Nigeria starts to move again

LONDON – Olusegun Obasanjo has now spent fifteen solid working months in office as Nigeria’s democratically elected president – and it shows from the moment the visitor arrives at the once chaotic, and dangerous, airport of Lagos. Gone are the pick up boys, pretending to be welcoming taxi drivers who rob you and dump your body by the road. Gone are the requests for bribes by custom officials. Gone is the air of disorder that made the simplest check-in a lengthy drama.

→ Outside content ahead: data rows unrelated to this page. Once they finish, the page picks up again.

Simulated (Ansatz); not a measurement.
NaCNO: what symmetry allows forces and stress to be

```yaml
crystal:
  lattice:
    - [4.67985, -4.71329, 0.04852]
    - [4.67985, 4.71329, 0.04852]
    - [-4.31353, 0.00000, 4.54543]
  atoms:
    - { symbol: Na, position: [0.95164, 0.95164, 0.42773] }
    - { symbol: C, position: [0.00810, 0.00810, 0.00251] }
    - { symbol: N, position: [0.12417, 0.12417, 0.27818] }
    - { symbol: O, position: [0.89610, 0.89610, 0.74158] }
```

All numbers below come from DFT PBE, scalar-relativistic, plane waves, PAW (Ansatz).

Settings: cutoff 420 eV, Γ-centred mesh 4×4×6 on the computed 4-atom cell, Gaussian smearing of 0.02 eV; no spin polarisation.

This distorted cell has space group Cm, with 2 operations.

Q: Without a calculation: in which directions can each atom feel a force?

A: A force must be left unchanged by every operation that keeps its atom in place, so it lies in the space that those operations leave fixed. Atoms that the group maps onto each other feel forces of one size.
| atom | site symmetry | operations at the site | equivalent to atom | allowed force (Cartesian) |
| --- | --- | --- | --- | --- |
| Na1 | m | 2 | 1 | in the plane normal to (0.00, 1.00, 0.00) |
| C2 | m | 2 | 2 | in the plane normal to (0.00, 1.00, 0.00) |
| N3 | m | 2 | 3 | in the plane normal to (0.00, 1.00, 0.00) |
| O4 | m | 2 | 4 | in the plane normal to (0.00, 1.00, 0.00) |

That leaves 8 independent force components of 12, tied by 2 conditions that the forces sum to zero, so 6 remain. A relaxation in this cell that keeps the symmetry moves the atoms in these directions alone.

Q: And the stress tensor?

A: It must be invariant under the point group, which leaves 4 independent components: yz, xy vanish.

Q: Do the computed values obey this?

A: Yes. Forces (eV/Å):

In my first conversation with the president for just over a year I asked him at once how things are going. “I underestimated two things. First the degree of corruption. Of course, I knew it was bad. But I never guessed how deep and wide it went. The second is the chaos in the electricity supply system. As far as I can see it was set up in a way to make sure it didn’t work. These are my two greatest problems. If I can get on top of these then Nigeria will start to move forward”. He didn’t mention the ethnic tensions between Christians and Muslims which already this year have claimed over 2,000 deaths in inter-communal riots. Nor did he mention the unrest in the Niger Delta, where the country’s fabulous oil wealth is a source of envy and bitterness to the impoverished local people who see the oil being whisked from under them while they receive barely any benefit. This is a nuts and bolts president who knows that part of the answer to placating this tension is to get the country moving again. Not for a day can he forget he inherited a country from his military predecessors which had been looted blind. Moreover, they left behind a country not only in economic chaos but one whose resources, scarce as they are, had been poorly and inefficiently utilized. There were simply no standards to speak of, either administrative or personal. It was every man, every tribe and every religion for itself.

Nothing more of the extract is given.